DEA2 Archives Exhibition and Virtual Conference
The recent unveilings of digital archives--the Emily Dickinson Collection produced and hosted by Amherst College and the Emily Dickinson Archive produced and hosted by the Houghton Library and Harvard University Press--have stirred up a new iteration of an old conversation within Dickinson studies. While the old conversation used to be concerned with who edited and published the work in print, we are now finally at a point where the work is being presented digitally (and multiply) in its manuscript form. But questions of editors and editions in Dickinson studies do not go away so easily. Since Dickinson’s work has always-already been edited and organized by outside hands, questions of structure and boundaries (themes we can often find within the writing itself) must repeatedly be asked—even when we think we are looking at the manuscripts alone. Digital archives remind us that no archive is a neutral space and that questions of curation and organization remain alive in our analyses of them. Dickinson’s work reminds us again and again that concrete notions of biography, genre, order, and other categories archives both rely upon and influence are fluid. This newest combination of the perpetually unorganizable Dickinson oeuvre and the stubbornly organized archive provides us with an open space for fresh conversation around Dickinson and the Archive.

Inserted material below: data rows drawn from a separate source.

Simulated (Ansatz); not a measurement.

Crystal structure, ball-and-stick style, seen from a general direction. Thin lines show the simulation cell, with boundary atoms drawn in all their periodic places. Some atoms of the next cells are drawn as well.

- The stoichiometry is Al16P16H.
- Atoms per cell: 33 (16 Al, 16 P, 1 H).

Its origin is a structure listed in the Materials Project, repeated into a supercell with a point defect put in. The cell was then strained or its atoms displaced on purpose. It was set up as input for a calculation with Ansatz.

The DEA invites essays and commentaries on these new digital archives and on the force of the Archive itself. We solicit responses (written or otherwise) from Dickinson scholars, Archive scholars, archivists, teachers, readers and anyone else curious and invested in the messy body of work we’ve come to know as Emily Dickinson’s.
Because this is a virtual conference online, we are not bounds by dates or geography. Any interested reader can comment at any time. We welcome your participation!